To mark what would have been Nelson Mandela’s 100th birthday, artists from around the world were asked to respond to his Struggle sketches with their own works, which together form the Unity series. Here, six image-makers discuss Mandela’s legacy and how they approached this once-in-a-lifetime commission.
To find out more about Nelson Mandela's artwork and to buy original pieces, visit the House of Mandela here
Portrait of Nelson Mandela by Grant Warren
Lene Pienaar, South Africa
Material: Oil on cotton paper
Nelson Mandela was an example of a man standing for his beliefs against all manner of internal and external odds. To speak of unity and restoration is an easy thing. But to spend nearly three decades in prison and then be handed the power to take retribution and – in the face of that – to choose forgiveness? That is something the likes of which the world has seldom seem.
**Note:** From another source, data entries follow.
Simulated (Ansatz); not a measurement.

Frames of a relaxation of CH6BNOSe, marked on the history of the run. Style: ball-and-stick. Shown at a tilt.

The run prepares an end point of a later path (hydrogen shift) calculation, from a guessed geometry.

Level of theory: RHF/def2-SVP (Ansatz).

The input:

Nelson Mandela's legacy echoes on beyond the grave. I believe that more now than ever, his choice poses a question to us all – what would you and I do under the same circumstances? Could we choose love, forgiveness or kindness when the world deals us loss and pain?
Thornton Dial, United States
Material: Pastel and acrylic on cotton paper
To me, Nelson Mandela represents the joys of the present and hope for the future, not the pain of the past. He learned from the past, and his ability to forgive and unite such a diverse array of people is inspiring.
It was easy for me to identify with Nelson Mandela’s sketches – I struggled to find my place on this blessed earth. Many of us share this common journey: for most we find that freedom is enough of a reward and rely on leaders like Mandela to unite us and take us into brighter futures.
Shen Jawei, China
Material: Acrylic on cotton paper (deckle edged Hahnemühle Museum Etching, 350gsm)
Nelson Mandela is – not was – my hero. He was a great fighter for justice, equality and freedom, but many people have fought for those things – he is a hero because he understood what tolerance means. Reconciliation is his legacy to us, without reconciliation there will never be peace.
Remember this great man. Treasure the legacy which he left us. Do something to make our world better.
Anna-Bella Geiger, Brazil
Material: Photo-engraving in metal, silk screen, collage, burnt leaf, India ink, colored pencil on cotton paper
To me, as an artist committed to social justice also within my own work, Mandela means the struggle for justice in its broadest sense – not just ethnic but social, religious and so on. In Brazil, where I’m from, we should listen to his advice more.
From the starting point of his original drawings printed in black, I developed many layouts. But besides conceptual possibilities, based on Mandela’s titles, there were also technical challenges – whatever was to be overprinted on his lithographs needed to permit a crisp and clear vision of Mandela’s graphic representation. The only possible solution was to employ transparent silkscreen inks. This did not mean limiting myself to light colors though as I wanted more intense colors for the more dramatic subjects – pure blue, dark violet and camouflage green.
Gabrielle Pool, New Zealand
Material: Oil and charcoal pencil on cotton paper
Nelson Mandela was an incredibly humble and selfless leader; a man of integrity who understood the power of compassion and forgiveness. I strongly believe we each possess a “soul calling.” Despite enormous challenges, Mandela fulfilled his soul calling by remaining focused and true to his life’s purpose.
My ancestral heritage is deeply rooted in New Zealand’s indigenous Māori culture. This inspired my interpretation through Māori art and design – I used traditional symbols representing each word. The colors were also influenced by Māori culture, which exclusively uses red, black and white. The red symbolizes the universal color of blood; despite racial differences, we all bleed the same color.
Charlie Mackesy, United Kingdom
Material: Acrylic and charcoal
Throughout my youth I was exposed to the Free Mandela campaigns but it was only during my visits to the Southern African region that I started to fully comprehend the severity of the situation. For Nelson Mandela to endure such atrocities means he had one of the most spiritual minds, one that endured, then forgave. Passion and emotion, when combined with spirituality, can overcome even the greatest of challenges.
It was very hard for me to add anything to these powerful symbols Nelson Mandela had drawn. Where possible I have tried to create tender drawings; I wanted to underscore the emotion that is already present in the works.